EC books are strange. I’ve read many. They are typified by an inordinate love for science, demographic studies, and sociology. This from supposed postmoderns who grimace at the idea that there are usable facts that can be known about certain things. They are almost universally correct about their assessments of the state of the Church in the West, preternaturally so in fact, but their solutions (on those rare occasions when they provide them) are often out of touch with reality or tread the same, tired programming pathways that have trod before unsuccessfully, just with more postmodern cool. Many are like a bad pulp novel that had been gripping in acts one and two, but concluded with some deus ex machina plot point that leaves you groaning. George Barna, not normally thought of as an Emerging Church hero but darned close to it nonetheless, is a perfect example of biting analysis yet with boneheaded solutions.

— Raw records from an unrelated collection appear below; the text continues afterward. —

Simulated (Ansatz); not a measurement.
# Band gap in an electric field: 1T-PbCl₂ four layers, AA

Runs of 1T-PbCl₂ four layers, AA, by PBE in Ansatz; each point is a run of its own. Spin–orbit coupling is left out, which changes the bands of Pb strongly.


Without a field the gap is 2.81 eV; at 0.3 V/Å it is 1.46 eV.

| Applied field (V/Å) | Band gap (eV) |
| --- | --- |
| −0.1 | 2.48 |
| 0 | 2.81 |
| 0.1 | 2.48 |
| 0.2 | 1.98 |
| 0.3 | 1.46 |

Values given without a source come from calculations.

I was also a little put off by Myers’s obvious “hey, if you want real answers, come to my expensive seminar” approach. It made the book a teaser for his consultation and speaking business. Too many of these books have that gotcha at the end, which tends to make them into little more than ads.
Okay, so I’ve been a bit critical about a book I read about three years ago. In summary, it’s one of those books every Christian serious about community and reaching outliers should read, but what you’re going to get out of it will vary wildly depending on where you are and what you’re looking for.
I love your thinking, “what you’re going to get out of it will vary wildly depending on where you are and what you’re looking for.” This is why I NEVER recommend an EC book to a new believer. They can be good for a relatively mature person who needs a little “shaking” but for guidance to someone on the wrong or shaky path, no way.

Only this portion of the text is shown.